Performing SQL, Hive and Impala queries#

For usage information and examples, see Performing SQL, Hive and Impala queries

class dataiku.SQLExecutor2(connection=None, dataset=None)#

This is a handle to execute SQL statements on a given SQL connection.

The connection is derived from either the connection parameter or the dataset parameter.

Parameters:

connection (string) – name of the SQL connection
dataset – name of a dataset or a dataiku.Dataset object.

static exec_recipe_fragment(output_dataset, query, pre_queries=[], post_queries=[], overwrite_output_schema=True, drop_partitioned_on_schema_mismatch=False)#

Executes a SQL query and store the results to the output_dataset after dropping its underlying table.

Parameters:

output_dataset (object) – dataiku.Dataset output dataset where to write the result of the query.
query (str) – SQL main query
pre_queries (list) – list of queries to be executed before the main query
post_queries (list) – list of queries to be executed after the main query
overwrite_output_schema (bool) – if True, generates the output schema from the query results. If False, maintains the existing output schema
drop_partitioned_on_schema_mismatch (bool) – for partitioned output datasets. If True, drops all partitions whose schema is inconsistent with that of the dataset. Only relevant when overwrite_output_schema=True

Returns:

None

query_to_df(query, pre_queries=None, post_queries=None, extra_conf={}, infer_from_schema=False, parse_dates=True, bool_as_str=False, dtypes=None, script_steps=None, script_input_schema=None, script_output_schema=None, **kwargs)#

This function returns the result of the main query as a pandas dataframe.

Parameters:

query (str) – SQL main query
pre_queries (list) – list of queries to be executed before the main query
post_queries (list) – list of queries to be executed after the main query
extra_conf – do not use
infer_from_schema (bool) – if True, the resulting pandas dataframe types are set per the SQL query datatypes rather than being inferred by pandas
parse_dates (bool) – if True, SQL datetime columns are set as datetime dtypes in the resulting pandas dataframe. The infer_from_schema must be True for this param to be relevant
bool_as_str (bool) – whether to cast boolean values as string
dtypes (dict) – with key= column name and value=`numpy.dtype()`
script_steps – do not use
script_input_schema – do not use
script_output_schema – do not use

Returns:

a pandas dataframe with the result of the query.

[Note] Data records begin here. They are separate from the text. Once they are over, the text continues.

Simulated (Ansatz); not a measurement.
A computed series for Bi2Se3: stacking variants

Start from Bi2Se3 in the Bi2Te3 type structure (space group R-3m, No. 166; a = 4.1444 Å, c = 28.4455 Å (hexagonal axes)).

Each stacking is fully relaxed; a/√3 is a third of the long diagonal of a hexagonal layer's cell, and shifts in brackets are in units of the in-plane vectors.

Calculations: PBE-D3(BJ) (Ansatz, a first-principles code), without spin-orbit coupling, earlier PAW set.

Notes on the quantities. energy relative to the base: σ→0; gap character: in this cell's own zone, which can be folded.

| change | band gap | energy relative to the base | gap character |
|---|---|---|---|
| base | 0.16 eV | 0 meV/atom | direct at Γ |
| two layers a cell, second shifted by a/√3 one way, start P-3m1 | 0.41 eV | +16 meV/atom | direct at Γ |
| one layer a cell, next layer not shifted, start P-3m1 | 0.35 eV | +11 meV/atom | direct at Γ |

query_to_iter(query, pre_queries=None, post_queries=None, extra_conf={}, script_steps=None, script_input_schema=None, script_output_schema=None, **kwargs)#

This function returns a QueryReader to iterate on the rows.

Parameters:

query (str) – the main query
pre_queries (list) – list of queries to be executed before the main query
post_queries (list) – list of queries to be executed after the main query
script_steps – do not use
script_input_schema – do not use
script_output_schema – do not use

Returns:

a QueryReader to iterate on the rows.

class dataiku.HiveExecutor(dataset=None, database=None, connection=None)#

static exec_recipe_fragment(query, pre_queries=[], post_queries=[], overwrite_output_schema=True, drop_partitioned_on_schema_mismatch=False, metastore_handling=None, extra_conf={}, add_dku_udf=False)#

query_to_df(query, pre_queries=None, post_queries=None, extra_conf={}, infer_from_schema=False, parse_dates=True, bool_as_str=False, dtypes=None, script_steps=None, script_input_schema=None, script_output_schema=None, **kwargs)#

query_to_iter(query, pre_queries=None, post_queries=None, extra_conf={}, script_steps=None, script_input_schema=None, script_output_schema=None, **kwargs)#

class dataiku.ImpalaExecutor(dataset=None, database=None, connection=None)#

static exec_recipe_fragment(output_dataset, query, pre_queries=[], post_queries=[], overwrite_output_schema=True, use_stream_mode=True)#

query_to_df(query, pre_queries=None, post_queries=None, connection=None, extra_conf={}, infer_from_schema=False, parse_dates=True, bool_as_str=False, dtypes=None, script_steps=None, script_input_schema=None, script_output_schema=None, **kwargs)#

query_to_iter(query, pre_queries=None, post_queries=None, connection=None, extra_conf={}, script_steps=None, script_input_schema=None, script_output_schema=None, **kwargs)#

class dataikuapi.dss.sqlquery.DSSSQLQuery(client, query, connection, database, dataset_full_name, pre_queries, post_queries, type, extra_conf, script_steps, script_input_schema, script_output_schema, script_report_location, read_timestamp_without_timezone_as_string, read_date_as_string, datetimenotz_read_mode, dateonly_read_mode, project_key)

A connection to a database or database-like on which queries can be run through DSS.

Important

Do not create this class directly, instead use dataikuapi.DSSClient.sql_query()

Usage example:

# run some query on a connection
query = client.sql_query('select * from "public"."SOME_TABLE"', connection='some_postgres_connection')
n = 0
for row in query.iter_rows():
    n += 1
    if n < 10:
        print("row %s : %s" % (n, row))
query.verify()
print("Returned %s rows" % n)

get_schema()

Get the query’s result set’s schema.

The schema made of DSS column types, and built from mapping database types to DSS types. The actual type in the database can be found in the originalType field (originalSQLType in BigQuery)

Returns:

a schema, as a dict with a columns array, in which each element is a column, itself as a dict of

name : the column name
type : the column type (smallint, int, bigint, float, double, boolean, date, string)
length : the string length
comment : the column name
originalType : type of the column in the database

Return type:

dict

iter_rows()

Get an iterator on the query’s results.

Returns:: an iterator over the rows, each row being a tuple of values. The order of values in the tuples is the same as the order of columns in the schema returned by get_schema(). The values are cast to python types according to the types in get_schema()
Return type:: iterator[list]

verify()

Verify that reading results completed successfully.

When using the iter_rows() method, and the iterator stops returning rows, there is no way to tell whether there are no more rows because the query didn’t return more rows, or because an error in the query, or in the fetching of its results, happened. You should thus call verify() after the iterator is done, because it will raise an Exception if an error happened.

Raises:: Exception